Fruend looked at the benefits of using subroutines by measuring the reduction in code size obtained by using subroutines over duplication of code for synchronized and try-finally statements. Code inflation is typically linear in the number of calls to subroutines, but if subroutine calls are nested in a certain way, there could be an exponential blow up in size. To measure the effect in realistic programs, several large programs and libraries were analyzed, as well as many smaller applets and applications. To put the measured savings into perspective, he computed the number of bytes saved by subroutines in the JDK as about 2,200 bytes. The size of all the class files for the JDK is about 8.7MB, making the space saved by subroutines approximately 0.02% of the total size. To put this in perspective, Freund told us that all symbolic names mentioned in the source code are also stored as strings represented as arrays of bytes in the class files. As such, the word java appears roughly 30,000 times in the class files for the JDK. If Sun had stuck with Oak, the original name for the Java language project, the shorter name would have saved 13 times as much space as subroutines do in the compilation of the JDK.

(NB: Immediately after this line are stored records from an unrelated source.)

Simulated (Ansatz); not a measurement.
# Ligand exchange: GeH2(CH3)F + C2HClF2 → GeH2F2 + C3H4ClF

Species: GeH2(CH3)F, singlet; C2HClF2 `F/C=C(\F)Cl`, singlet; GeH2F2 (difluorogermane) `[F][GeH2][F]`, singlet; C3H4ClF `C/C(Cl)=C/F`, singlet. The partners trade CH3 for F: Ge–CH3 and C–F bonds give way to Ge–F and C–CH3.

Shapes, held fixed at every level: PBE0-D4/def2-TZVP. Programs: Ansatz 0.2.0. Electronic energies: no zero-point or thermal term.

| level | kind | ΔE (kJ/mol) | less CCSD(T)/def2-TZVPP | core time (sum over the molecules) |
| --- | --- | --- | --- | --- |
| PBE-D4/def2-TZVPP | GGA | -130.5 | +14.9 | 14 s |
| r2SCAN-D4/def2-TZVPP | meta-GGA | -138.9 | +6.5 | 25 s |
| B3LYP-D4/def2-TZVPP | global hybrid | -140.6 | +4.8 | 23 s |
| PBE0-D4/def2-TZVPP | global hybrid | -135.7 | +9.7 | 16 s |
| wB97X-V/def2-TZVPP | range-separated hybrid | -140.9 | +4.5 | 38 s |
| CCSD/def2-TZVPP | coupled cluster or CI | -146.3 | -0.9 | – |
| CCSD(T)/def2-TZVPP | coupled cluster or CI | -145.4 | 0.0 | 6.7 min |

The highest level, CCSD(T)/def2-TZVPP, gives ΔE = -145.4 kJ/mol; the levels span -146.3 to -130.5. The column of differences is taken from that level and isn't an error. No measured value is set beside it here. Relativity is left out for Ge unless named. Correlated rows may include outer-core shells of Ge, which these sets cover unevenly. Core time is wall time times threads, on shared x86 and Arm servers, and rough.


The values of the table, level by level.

Freund’s measurements of various programs indicated that, while fears of code size inflation are reasonable, it is not encountered in any of the programs studied. Only a handful of all the methods in his test cases were significantly smaller due to subroutines.

Mark Jones of the Department of Computer Science, University of Nottingham, gave a talk entitled The Functions of Java Bytecode. Java bytecode provides a portable representation for programs that allows executable content to be embedded in web pages, transferred across a network, and executed on a remote user's machine. Features like these provide many new opportunities for developers, but special precautions must be taken to protect users from badly-behaved programs, which might otherwise destroy valuable data or compromise their privacy. To avoid such problems, bytecode programs from untrusted sources must be verified before they are used. If a program passes, then it should be well-behaved, and should not be able to subvert the other security mechanisms of the Java

platform. However, if a program fails, then it will be rejected.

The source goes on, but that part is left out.